Health insurance plans cancelled for over 250,000 Coloradans due to Obamacare overhaul

Some plans didn't meet basic requirements

DENVER - More than 250,000 Coloradans are losing their health insurance because of the Affordable Care Act, also known as "Obamacare." That's according to the state Division of Insurance in a count of people on health plans canceled by 23 carriers in the wake of new federal requirements.

In some cases, the insurance plans do not include the benefits that are required by the law as of Jan. 1. In other cases, the companies don't want to write that particular line of business any longer.

"There were a lot of plans out there that were bare bones with limited benefits that didn't offer protection from serious financial ruin," said Vince Plymell, with the Colorado Division of Insurance. "The idea is that the coverage will be improved, and people will have access to that coverage where they didn't before. For example, individuals don't have to worry about pre existing health conditions." 
 
The state agency announced Wednesday that 106,083 people are on individual plans that are being canceled. Approximately 75 percent of those people were covered by the Kaiser Foundation Health Plan of Colorado and Anthem-affiliate company HMO Colorado, the Colorado Department of Regulatory Agencies reports.

Another 143,116 people are losing insurance plans from the small group market. DORA reports the same two companies covered 76 percent of those people.

DORA also indicates that Kaiser and HMO Colorado offer new plans that would cover these individuals. Some are available through the Connect for Health Colorado exchange, others are available off the exchange.

When a customer's plan is canceled, the provider must send a letter notifying them of the alternative options available under the new law -- including the options available from other companies.

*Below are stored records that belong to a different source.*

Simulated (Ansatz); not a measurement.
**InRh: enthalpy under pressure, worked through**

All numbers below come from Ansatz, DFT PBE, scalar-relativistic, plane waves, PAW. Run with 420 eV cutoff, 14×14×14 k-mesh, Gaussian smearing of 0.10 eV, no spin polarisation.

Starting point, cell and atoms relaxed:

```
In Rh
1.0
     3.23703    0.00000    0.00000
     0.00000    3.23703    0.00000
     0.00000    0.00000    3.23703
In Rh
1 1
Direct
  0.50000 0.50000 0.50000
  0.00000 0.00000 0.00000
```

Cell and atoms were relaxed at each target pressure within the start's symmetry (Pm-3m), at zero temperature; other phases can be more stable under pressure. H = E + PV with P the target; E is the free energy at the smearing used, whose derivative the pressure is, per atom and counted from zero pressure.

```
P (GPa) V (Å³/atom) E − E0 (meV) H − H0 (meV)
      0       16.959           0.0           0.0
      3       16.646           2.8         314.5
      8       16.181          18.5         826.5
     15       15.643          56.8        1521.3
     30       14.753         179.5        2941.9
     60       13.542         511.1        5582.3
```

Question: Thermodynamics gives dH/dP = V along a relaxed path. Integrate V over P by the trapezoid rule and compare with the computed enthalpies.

Maria Crago said her individual plan insurance was canceled two months ago, so she sought out a new plan from her employer and found she could get a much better plan for about 37 percent more than she is currently paying.

"Now I have prescription coverage and a much lower co-pay, which means I'll go to the doctor more when I really need to," said Crago. "It's a much better option for me. But still, I don't like the government bullying us into insurance."